Here I will be frank and say that the ruling Supreme Council of the Armed Forces (SCAF) has initiated this crisis with the United States, because it believes that American civil society organizations – financed by the State Department in Washington – are responsible for inciting Egyptian youths into an uprising against SCAF. These youths have begun to chant the slogan “down with the military”, demanding that power be handed over to whom? No one knows!

I am not against the Egyptian youths and their uprising, but their battle with the military is a big mistake. They were driven towards this as a result of shortcomings in America’s interpretation of the complexities of the current Egyptian scene.

The youths recently won a round against SCAF by mobilizing the street toward a bloody clash with the military, in order to shake its legitimacy and its popular prestige. But SCAF has regained the initiative with its abrasive propaganda campaign against the Egyptian youths. It has been able to cast doubt on their innocence by accusing them of receiving money from American financiers, who are seeking to fan the flames of anarchy in a society that is now longing for calm and peace.

SCAF’s escalation of its confrontation with the revolutionary youths – and with the United States, its use of security bodies to pursue them, and its referral of documents seized against them to the judiciary, have all made it difficult for the military to retreat and to reach a peaceful settlement that safeguards the dignity of all parties implicated in the crisis.

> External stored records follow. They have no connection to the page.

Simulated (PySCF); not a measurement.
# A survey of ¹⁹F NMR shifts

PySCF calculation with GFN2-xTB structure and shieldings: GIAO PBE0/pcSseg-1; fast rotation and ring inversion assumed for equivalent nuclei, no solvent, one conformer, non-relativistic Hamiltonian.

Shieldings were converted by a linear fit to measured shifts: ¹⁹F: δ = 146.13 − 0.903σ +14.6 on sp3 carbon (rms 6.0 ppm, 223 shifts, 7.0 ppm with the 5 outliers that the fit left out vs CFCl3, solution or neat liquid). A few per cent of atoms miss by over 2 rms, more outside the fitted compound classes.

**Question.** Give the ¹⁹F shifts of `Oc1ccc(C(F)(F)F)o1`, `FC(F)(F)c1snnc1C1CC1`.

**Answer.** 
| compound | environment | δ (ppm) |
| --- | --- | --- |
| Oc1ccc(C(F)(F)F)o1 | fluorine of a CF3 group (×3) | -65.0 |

The confrontation with the United States is further complicated as a result of personal interventions by those with vested interests. This in turn has exacerbated the crisis. Faiza Abu Al Naja, the long-time serving Minister of Planning and International Cooperation, is known for her ties with the family of former president Hosni Mubarak, and the veteran [former UN Secretary General] Boutros Boutros-Ghali. There is little doubt that both parties exploited Al Naja’s anger against the United States for channeling financial assistance to the youths and human rights organizations through means other than her ministry. There is no doubt also that a campaign against the United States can provide the Mubarak family with a degree of vengeance and satisfaction in response to America’s participation in bringing about the downfall of the former regime. As for Boutros-Ghali, he also remembers America’s role in blocking the renewal of his term as Secretary General of the United Nations.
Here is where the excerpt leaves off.